632 F.3d 338 (6th Cir. 2011), 10-5584, Baze v. Parker
|Citation:||632 F.3d 338|
|Opinion Judge:||BOGGS, Circuit Judge.|
|Party Name:||Ralph Stevens BAZE, Jr., Petitioner-Appellant, v. Philip PARKER, Respondent-Appellee.|
|Attorney:||David M. Barron, Kentucky Department of Public Advocacy, Frankfort, Kentucky, Dennis J. Burke, Kentucky Department of Public Advocacy, LaGrange, Kentucky, for Appellant. William Robert Long, Jr., Office of the Kentucky Attorney General, Frankfort, Kentucky, for Appellee.|
|Judge Panel:||Before: BOGGS, COLE, and COOK, Circuit Judges. BOGGS, J., delivered the opinion of the court, in which COOK, J., joined. COLE, J. (pp. 346 - 47), delivered a separate opinion concurring in the judgment. COLE, Circuit Judge, concurring in the judgment.|
|Case Date:||February 04, 2011|
|Court:||United States Courts of Appeals, Court of Appeals for the Sixth Circuit|
David M. Barron, Kentucky Department of Public Advocacy, Frankfort, Kentucky, Dennis J. Burke, Kentucky Department of Public Advocacy, LaGrange, Kentucky, for Appellant.
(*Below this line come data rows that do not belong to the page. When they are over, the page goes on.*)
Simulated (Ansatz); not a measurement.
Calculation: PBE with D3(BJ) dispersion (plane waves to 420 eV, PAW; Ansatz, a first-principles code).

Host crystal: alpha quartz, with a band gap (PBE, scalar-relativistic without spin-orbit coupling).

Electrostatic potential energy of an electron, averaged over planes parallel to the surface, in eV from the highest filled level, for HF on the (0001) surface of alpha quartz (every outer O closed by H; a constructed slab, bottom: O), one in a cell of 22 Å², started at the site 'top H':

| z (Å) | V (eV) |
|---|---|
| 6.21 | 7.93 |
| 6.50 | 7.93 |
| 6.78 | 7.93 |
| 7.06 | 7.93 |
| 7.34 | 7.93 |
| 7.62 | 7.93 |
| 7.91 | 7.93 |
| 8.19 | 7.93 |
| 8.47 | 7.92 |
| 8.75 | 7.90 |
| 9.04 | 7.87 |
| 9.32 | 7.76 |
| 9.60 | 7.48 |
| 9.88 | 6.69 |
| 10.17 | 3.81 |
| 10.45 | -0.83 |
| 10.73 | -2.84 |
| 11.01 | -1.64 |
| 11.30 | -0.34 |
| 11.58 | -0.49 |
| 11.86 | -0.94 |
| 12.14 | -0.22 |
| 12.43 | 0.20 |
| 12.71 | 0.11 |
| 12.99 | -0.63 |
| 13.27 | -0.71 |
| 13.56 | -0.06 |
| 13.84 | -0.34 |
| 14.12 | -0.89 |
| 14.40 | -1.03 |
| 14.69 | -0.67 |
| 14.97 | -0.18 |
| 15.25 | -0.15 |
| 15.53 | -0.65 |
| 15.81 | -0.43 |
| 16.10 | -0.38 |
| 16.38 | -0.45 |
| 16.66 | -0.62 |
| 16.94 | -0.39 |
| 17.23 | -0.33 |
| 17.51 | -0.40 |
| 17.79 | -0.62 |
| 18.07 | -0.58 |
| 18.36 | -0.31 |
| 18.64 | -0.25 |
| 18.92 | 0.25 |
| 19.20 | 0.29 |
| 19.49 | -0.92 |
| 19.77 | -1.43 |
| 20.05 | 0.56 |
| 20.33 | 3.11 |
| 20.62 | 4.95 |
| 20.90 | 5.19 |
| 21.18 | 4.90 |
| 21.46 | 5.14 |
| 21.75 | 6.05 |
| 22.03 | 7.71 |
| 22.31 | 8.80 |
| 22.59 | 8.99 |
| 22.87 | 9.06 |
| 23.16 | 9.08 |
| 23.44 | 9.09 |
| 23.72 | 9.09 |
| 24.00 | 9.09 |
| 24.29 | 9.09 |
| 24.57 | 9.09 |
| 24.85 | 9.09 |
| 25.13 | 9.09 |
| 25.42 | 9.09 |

William Robert Long, Jr., Office of the Kentucky Attorney General, Frankfort, Kentucky, for Appellee.
Ralph Stevens Baze, Jr., a Kentucky inmate on death row, wishes to interview prison personnel to support his application for clemency. After the Kentucky Department of Corrections (" KDOC" ) denied Baze's request for unfettered access to these personnel, Baze sought relief in district court with a motion to order KDOC
to allow him to conduct his desired interviews. The district court denied Baze's motion for a want of jurisdiction, and we affirm.
In February 1994, a Kentucky jury sentenced Baze to death for the 1992 murders of Sheriff Steven Bennett and Deputy Sheriff Arthur Briscoe. Direct review concluded in 1998, and this court upheld the denial of Baze's petition for a writ of habeas corpus in 2004. Baze v. Parker, 371 F.3d 310, 315 (6th Cir.2004), cert. denied, 544 U.S. 931, 125 S.Ct. 1670, 161 L.Ed.2d 495 (2005).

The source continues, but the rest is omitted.